On the rational approximation of the sum of the reciprocals of the Fermat numbers

TL;DR

This paper investigates the irrationality measures of special functions related to Fermat numbers, proving they have irrationality exponent exactly 2, and establishes non-vanishing determinants of certain Hankel matrices associated with these functions.

Contribution

It proves the non-vanishing of Hankel determinants for specific sequences and determines the irrationality exponent of the sum of reciprocals of Fermat numbers as exactly 2.

Findings

Determinants of certain Hankel matrices are nonzero for all sizes.

Irrationality exponents of the functions at reciprocal integers are exactly 2.
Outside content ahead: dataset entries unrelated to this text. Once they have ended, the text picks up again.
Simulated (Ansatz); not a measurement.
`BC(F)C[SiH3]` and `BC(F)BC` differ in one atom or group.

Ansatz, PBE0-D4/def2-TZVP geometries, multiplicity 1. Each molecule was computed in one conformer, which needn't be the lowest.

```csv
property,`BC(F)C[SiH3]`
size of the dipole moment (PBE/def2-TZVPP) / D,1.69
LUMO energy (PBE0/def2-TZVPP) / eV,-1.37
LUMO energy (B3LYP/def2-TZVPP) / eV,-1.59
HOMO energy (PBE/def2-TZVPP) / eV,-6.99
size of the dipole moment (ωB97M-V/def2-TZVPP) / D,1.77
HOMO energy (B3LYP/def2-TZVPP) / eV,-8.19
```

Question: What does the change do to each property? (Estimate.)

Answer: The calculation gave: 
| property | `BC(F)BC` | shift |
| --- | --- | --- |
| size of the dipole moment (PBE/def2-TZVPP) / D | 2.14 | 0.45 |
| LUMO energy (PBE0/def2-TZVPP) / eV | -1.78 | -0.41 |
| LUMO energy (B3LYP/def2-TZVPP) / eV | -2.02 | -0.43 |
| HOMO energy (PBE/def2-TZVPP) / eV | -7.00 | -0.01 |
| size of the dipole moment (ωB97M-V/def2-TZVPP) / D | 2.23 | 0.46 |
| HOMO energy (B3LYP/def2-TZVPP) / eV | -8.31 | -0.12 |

Sum of reciprocals of Fermat numbers has irrationality exponent 2.

Abstract

Let $\C{G}(z):=\sum_{n=0}^\infty z^{2^n}(1-z^{2^n})^{-1}$ denote the generating function of the ruler function, and $\C{F}(z):=\sum_{n=0}^\infty z^{2^n}(1+z^{2^n})^{-1}$; note that the special value $\C{F}(1/2)$ is the sum of the reciprocals of the Fermat numbers $F_n:=2^{2^n}+1$. The functions $\C{F}(z)$ and $\C{G}(z)$ as well as their special values have been studied by Mahler, Golomb, Schwarz, and Duverney; it is known that the numbers $\C{F}(\ga)$ and $\C{G}(\ga)$ are transcendental for all algebraic numbers $\ga$ which satisfy $0<\ga<1$. For a sequence $\mathbf{u}$, denote the Hankel matrix $H_n^p(\mathbf{u}):=(u({p+i+j-2}))_{1\leqslant i,j\leqslant n}$. Let $\ga$ be a real number. The {\em irrationality exponent} $\mu(\ga)$ is defined as the supremum of the set of real numbers $\mu$ such that the inequality $|\ga-p/q|<q^{-\mu}$ has infinitely many solutions $(p,q)\in\B{Z}\times\B{N}.$ In this paper, we first prove that the determinants of $H_n^1(\mathbf{g})$ and $H_n^1(\mathbf{f})$ are nonzero for every $n\geqslant 1$. We then use this result to prove that for $b\geqslant 2$ the irrationality exponents $\mu(\C{F}(1/b))$ and $\mu(\C{G}(1/b))$ are equal to 2; in particular, the irrationality exponent of the sum of the reciprocals of the Fermat numbers is 2.